During the development and debugging of a complex subsystem of Vsoft's VideoClick server, it occurred to me that life would be easier if I had a log of each call to AddRef/Release. Consequently, I built just such a tool, which I call "RefCatcher" (see Figure 1). For each COM object I build, RefCatcher (source code available electronically; see "Resource Center," page 5) tracks the number of AddRef/Release calls, the source file, line number, and function it was called from (if available). When the application terminates, RefCatcher reports unbalanced reference counts.

To build the tool, I first had to resolve a few issues, including how to:

• Hook into the AddRef/Release.
• Get the function name, line number, and source-file name of the caller to AddRef/Release.

• Test the count balance at the program's end.

Hooking Into AddRef/Release

The general solution requires a wrapper around the interface--tedious work indeed. However, it was relatively easy for us to implement the wrapper because most of our COM objects are created in-house and are built using a framework based on classes from Dale Rogerson's Inside COM (Microsoft Press, 1997).

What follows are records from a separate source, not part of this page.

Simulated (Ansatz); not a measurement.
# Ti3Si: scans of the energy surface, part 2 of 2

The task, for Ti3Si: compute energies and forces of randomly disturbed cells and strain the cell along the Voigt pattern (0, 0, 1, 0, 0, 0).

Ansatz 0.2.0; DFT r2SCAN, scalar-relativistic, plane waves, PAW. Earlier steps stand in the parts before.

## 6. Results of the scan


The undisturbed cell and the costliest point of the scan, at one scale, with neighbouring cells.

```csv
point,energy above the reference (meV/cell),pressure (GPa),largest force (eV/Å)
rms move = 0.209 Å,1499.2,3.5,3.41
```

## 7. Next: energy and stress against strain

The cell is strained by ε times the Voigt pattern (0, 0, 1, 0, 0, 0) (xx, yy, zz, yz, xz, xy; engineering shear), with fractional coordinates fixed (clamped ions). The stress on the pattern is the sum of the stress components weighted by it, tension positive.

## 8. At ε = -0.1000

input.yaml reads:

As Listing One shows, all of our COM classes inherit from CUnknown, so all I had to do is modify the AddRef/Release implementation.

Getting Symbolic Information

The fun part is actually getting the symbolic information. Visual C++ lets you store debugging information in a separate file. You can then use the Program Data Base (PDB) in run time to associate between addresses and symbolic information. Contrary to common belief, this information does not degrade performance and is available in release builds as well. To get symbolic information, I used DbgHelp.dll (documented in the MSDN).

Testing at the End of the Application

You have a couple of alternatives when calling a function at program end: calling atexit() or using the destructor of a global object. I used the latter. You only need to make sure that this global object is allocated before any COM objects are instantiated.

Participating Classes

As Figure 2 illustrates, implementing the tool requires three classes:

• The COM object itself is modified to register the calls to AddRef/Release (see Listing Two).
• A SymbolHandler that is responsible for supplying symbolic information (function name, line number, and so on).

• RefCountingRot, a repository of the calls is kept in a singleton object, which tests at the end of the program for a mismatch between the calls. (ROT is short for "Running Object Table," a term borrowed from the COM standard.)

Finding Who Called AddRef/Release

Looking at the stack is not for the faint of heart. In this case, the task at hand is simple: The last value pushed into the stack before calling a function is always the return address. Supplying the return address to the SymbolHandler object gives the source-file name, line number, and function name.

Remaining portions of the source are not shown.